Shuttering of algorithm-based jeans company is a cautionary tale for Portland makers.
Crystal Beasley, a veteran Mozilla product developer, had two ideas when she launched her apparel company QCut in 2014: give women jeans in 400 sizes rather than the measly 10 to 20 sizes most brands carry, and overhaul an apparel manufacturing industry that is geared to fast fashion and offshore production and immune to technological innovation.
Beasley succeeded, at least partially, in her first goal. QCut garnered massive media love, easily surpassed its $75,000 initial Kickstarter funding goal and had 728 backers, most of whom were women eager to receive a pair of the celebrated near-custom jeans.
But Beasley ran into the tribulations of new, non-technology entrepreneurs who want to move beyond ‘maker’ status — that is, a weak funding environment and little existing infrastructure support.
Last week, QCut had to close its Southwest Portland pop-up jeans fitting shop, and Beasley will notify her outstanding Kickstarter customers today that company operations will cease due to lack of funding.
“I’ve got a classic problem,” Beasley said. “The costs at the scale I’m at are so much more than the costs for the pair of jeans you can go down to the mall and get.”
Beasley was direct selling QCut jeans for $235 with a many-weeks turnaround time.
The company’s unique solution to the jeans-fitting problem so many women — and men — face is a proprietary sizing algorithm developed by Gerald Ruderman, formerly a QCut partner.
The algorithm allows a jeans-loving customer to input height, weight, shoe size, bra size, along with the size and brand name of their most-treasured pair of existing jeans, to create a custom product without the requirement for an in-person meeting.
Instead, QCut mailed trial jeans to customers based on the algorithm’s recommendation. Customers opened their jeans and lived happily ever after or sent them back for additional adjustment or cuff hemming.
Beasley’s Kickstarter earnings allowed her to get operations going, including working with different Los Angeles-based manufacturers to sew the finished jeans, which are all made from a dark, Italian-made denim.
Because every jean is basically different, especially once a customer has pinned for cuff length they want, finding manufacturing partners has been trying, Beasley said.
“Manufacturers weren’t dialing in the type of quality tolerances we wanted – we’ve had to do a lot of troubleshooting.”
Beasley longed to set up or encourage local lean manufacturing with QCut as a primary customer, and was looking to find roughly US $2 million to push that idea forward, but the dream foundered when she failed to get capital investors.
“Nobody in the Portland funding scene was willing to make that kind of investment,” she said.

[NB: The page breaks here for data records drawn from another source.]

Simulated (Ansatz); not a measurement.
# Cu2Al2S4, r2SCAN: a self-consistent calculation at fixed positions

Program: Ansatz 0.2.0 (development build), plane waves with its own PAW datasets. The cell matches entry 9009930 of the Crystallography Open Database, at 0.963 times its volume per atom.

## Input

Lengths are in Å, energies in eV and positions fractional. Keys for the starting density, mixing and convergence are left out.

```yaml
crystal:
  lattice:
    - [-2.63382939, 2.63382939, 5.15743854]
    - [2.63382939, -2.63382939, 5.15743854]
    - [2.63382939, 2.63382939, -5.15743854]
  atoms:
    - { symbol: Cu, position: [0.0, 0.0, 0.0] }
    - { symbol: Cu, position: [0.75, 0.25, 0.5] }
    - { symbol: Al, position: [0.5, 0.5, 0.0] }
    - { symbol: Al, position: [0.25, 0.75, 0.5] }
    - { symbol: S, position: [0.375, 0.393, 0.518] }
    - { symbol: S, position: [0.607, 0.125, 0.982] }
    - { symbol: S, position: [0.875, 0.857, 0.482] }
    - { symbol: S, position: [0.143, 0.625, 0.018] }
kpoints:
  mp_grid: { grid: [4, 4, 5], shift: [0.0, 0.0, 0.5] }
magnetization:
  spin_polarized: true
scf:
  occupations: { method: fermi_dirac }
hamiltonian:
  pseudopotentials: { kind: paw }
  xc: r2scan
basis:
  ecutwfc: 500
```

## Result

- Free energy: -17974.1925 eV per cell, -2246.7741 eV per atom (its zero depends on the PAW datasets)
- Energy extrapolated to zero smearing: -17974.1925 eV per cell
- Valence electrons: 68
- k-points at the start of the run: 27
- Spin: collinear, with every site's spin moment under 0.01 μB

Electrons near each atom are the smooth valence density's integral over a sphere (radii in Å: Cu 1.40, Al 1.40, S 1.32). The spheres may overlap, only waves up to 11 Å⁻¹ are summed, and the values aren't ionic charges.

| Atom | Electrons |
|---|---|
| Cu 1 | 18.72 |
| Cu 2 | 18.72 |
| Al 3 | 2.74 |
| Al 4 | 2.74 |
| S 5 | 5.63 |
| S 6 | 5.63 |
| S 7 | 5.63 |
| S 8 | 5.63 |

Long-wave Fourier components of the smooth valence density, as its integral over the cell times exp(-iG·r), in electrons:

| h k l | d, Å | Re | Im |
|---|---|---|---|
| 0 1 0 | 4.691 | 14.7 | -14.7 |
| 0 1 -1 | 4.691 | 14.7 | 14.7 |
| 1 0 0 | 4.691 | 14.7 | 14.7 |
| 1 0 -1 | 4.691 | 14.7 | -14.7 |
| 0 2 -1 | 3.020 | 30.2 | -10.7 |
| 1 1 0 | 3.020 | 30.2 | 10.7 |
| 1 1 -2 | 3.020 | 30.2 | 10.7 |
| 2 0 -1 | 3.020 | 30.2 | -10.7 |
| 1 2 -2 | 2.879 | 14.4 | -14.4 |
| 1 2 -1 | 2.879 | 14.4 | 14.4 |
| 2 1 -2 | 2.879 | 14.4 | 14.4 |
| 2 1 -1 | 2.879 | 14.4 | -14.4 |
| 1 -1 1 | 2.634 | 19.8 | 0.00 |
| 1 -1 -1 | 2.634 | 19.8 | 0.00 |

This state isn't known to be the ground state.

That doesn’t surprise Jasmine Agnor, marketing communications manager at the Oregon Manufacturing Extension Partnership based in Portland.
“Portland is just starting to address the needs of apparel makers,” Agnor said, “but it’s definitely more difficult to build a physical product, with multiple supply chains than it is, to say, create a piece of software.”
Investor bias toward tech startups and the paucity of a ‘business ecosystem’ for apparel and fashion entrepreneurs are reasons Dawn Moothart founded the Portland Apparel Lab (PAL), a maker’s space and business accelerator in 2014.
PAL has languished in the past year, and Moothart is getting ready to put up its own Kickstarter this weekend for a new collaborative workspace in partnership with the city’s fabrication lab ADX.
PAL at ADX, as Moothart says the new space will be called, will focus on early-stage companies at a smaller size than QCut. But she said going from startup to a medium-sized, mature business is also challenging.
“It’s true that it’s difficult for middle-stage business to go to the next level. There’s a hump there, and fundraising is tough if you are in apparel/fashion,” she said.
Moothart especially mourns the loss of QCut, as she had just returned her own QCut custom jeans due to a stretching issue, and now wonders if she’ll get to receive a finished pair.
“When I first put on the jeans it was ‘Oh my god, there’s no gap in the back,’” she said. “They just fit well everywhere.”
All four of the employees at the QCut pop-up were laid off on Friday, and Beasley said Thursday would likely result in the worst-case scenario for her and partner Karen Ertmann (former CEO of Animation Dynamics): having to lay off the rest of the small staff.
Beasley said her next step is to try to sell the QCut algorithm and production system to an established apparel or manufacturing company.